Reputation: 745
I want to delete records from Table1 (Rows > 300 million records) based on this criteria (returns > 100 million records):
Column1 IS NULL AND Column2 IS NULL AND Column3 IS NULL AND Column4 IS NULL AND Column5 IS NULL AND Column6 IS NULL AND Column7 IS NULL
Table definition:
CREATE TABLE [dbo].[Table1](
[ID] [uniqueidentifier] NOT NULL,
[Column1] [float] NULL,
[Column2] [float] NULL,
[Column3] [float] NULL,
[Column4] [float] NULL,
[Column5] [float] NULL,
[Column6] [float] NULL,
[Column7] [float] NULL,
[Table2ID] [uniqueidentifier] NULL,
PRIMARY KEY CLUSTERED
(
[ID] ASC
)WITH (PAD_INDEX = OFF, STATISTICS_NORECOMPUTE = OFF, IGNORE_DUP_KEY = OFF, ALLOW_ROW_LOCKS = ON, ALLOW_PAGE_LOCKS = ON) ON [PRIMARY]
) ON [PRIMARY]
GO
Note: Table2ID is the foreign key contraint from Table2
CREATE TABLE [dbo].[Table2](
[ID] [uniqueidentifier] NOT NULL,
[Column1] [date] NULL,
[Column2] [tinyint] NULL,
[Column3] [tinyint] NULL,
CONSTRAINT [PK_Table2_ID] PRIMARY KEY CLUSTERED
(
[ID] ASC
)WITH (PAD_INDEX = OFF, STATISTICS_NORECOMPUTE = OFF, IGNORE_DUP_KEY = OFF, ALLOW_ROW_LOCKS = ON, ALLOW_PAGE_LOCKS = ON) ON [PRIMARY]
) ON [PRIMARY]
GO
I also want to delete all orphan records from Table2 (Row count around 10 million records) which are no longer referenced in Table1. Here are the approaches which I took:
a. Create temp table #table1 with Table1ID and Table2ID columns. Capture all relevant Table1IDs and run the below delete query.
Delete from Table1 where ID in (select Table1ID from #table1)
Delete from Table2 where ID in (select Table2ID from #table1)
The above query is taking enormous time possibly because of table scans.

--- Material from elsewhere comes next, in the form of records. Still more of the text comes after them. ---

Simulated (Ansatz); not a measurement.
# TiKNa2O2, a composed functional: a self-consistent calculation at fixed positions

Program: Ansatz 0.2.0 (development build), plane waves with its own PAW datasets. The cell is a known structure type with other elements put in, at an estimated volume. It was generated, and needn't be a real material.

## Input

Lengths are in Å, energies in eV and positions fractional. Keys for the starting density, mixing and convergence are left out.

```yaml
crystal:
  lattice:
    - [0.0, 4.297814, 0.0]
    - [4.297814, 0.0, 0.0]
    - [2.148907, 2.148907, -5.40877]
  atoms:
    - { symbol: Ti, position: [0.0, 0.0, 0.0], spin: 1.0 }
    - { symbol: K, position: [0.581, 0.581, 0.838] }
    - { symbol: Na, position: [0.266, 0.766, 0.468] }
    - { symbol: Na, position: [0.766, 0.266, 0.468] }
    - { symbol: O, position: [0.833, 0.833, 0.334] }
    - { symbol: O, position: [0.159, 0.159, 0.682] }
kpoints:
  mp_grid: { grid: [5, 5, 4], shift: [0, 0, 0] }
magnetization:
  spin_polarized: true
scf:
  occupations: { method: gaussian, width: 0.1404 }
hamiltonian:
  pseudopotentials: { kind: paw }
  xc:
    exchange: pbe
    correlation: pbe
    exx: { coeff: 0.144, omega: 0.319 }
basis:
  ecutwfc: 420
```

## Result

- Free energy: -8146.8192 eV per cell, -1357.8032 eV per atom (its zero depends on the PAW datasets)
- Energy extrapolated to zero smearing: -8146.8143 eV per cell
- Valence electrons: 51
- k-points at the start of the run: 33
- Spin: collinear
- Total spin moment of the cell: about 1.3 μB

b. Everything same as above but create unique clustered index on Table1ID column and unique index on Table2ID in #table1 and run the below query:
Delete from Table1 t1 join #table1 tmp1 on t1.ID=tmp1.Table1ID
Delete from Table2 t2 join #table1 tmp1 on t1.ID=tmp1.Table2ID
Is there a better way to handle this scenario? What is the best possible way to delete records from Table1 and Table2?
Note: I am aware of the approach where we create a new table, dump all the relevant data and rename it. Please provide suggestions on alternative approaches - pros and cons.
Upvotes: 3
Views: 2527
Reputation: 5120
If I uderstand correctly, filtered index and batch deletion should help (SQL Server 2008 or later):
create index IX_1 on dbo.Table1 (Column1, Column2, ...) include (Table2ID) where Column1 is NULL and Column2 is NULL and ...
create table #Deleted (Table2ID uniqueidentifier NULL)
create index #IX_Deleted on #Deleted (Table2ID) where Table2ID is not NULL
select 1
while @@rowcount > 0
delete top (50000) T
output deleted.Table2ID into #Deleted (Table2ID)
from dbo.Table1 T
where Column1 is NULL and Column2 is NULL and ...
select 1
while @@rowcount > 0
delete top (50000) T
from dbo.Table2 T
join (select distinct Table2ID from #Deleted where Table2ID is not NULL) D on D.Table2ID = T.ID
drop table #Deleted
drop index IX_1 on dbo.Table1
And, depending on need (one time operation, or periodical), index IX_1
can be kept.
On SQL Server 2005 the same can be done with an indexed computed column.
Upvotes: 0
Reputation: 2019
As You really want to delete high percentage, so you may consider this approach
SELECT col1, col2, ... INTO #SomeHoldingtable
FROM MyTable WHERE ..condition..
TRUNCATE TABLE MyTable
INSERT MyTable (col1, col2, ...)
SELECT col1, col2, ... FROM #SomeHoldingtable
Upvotes: 4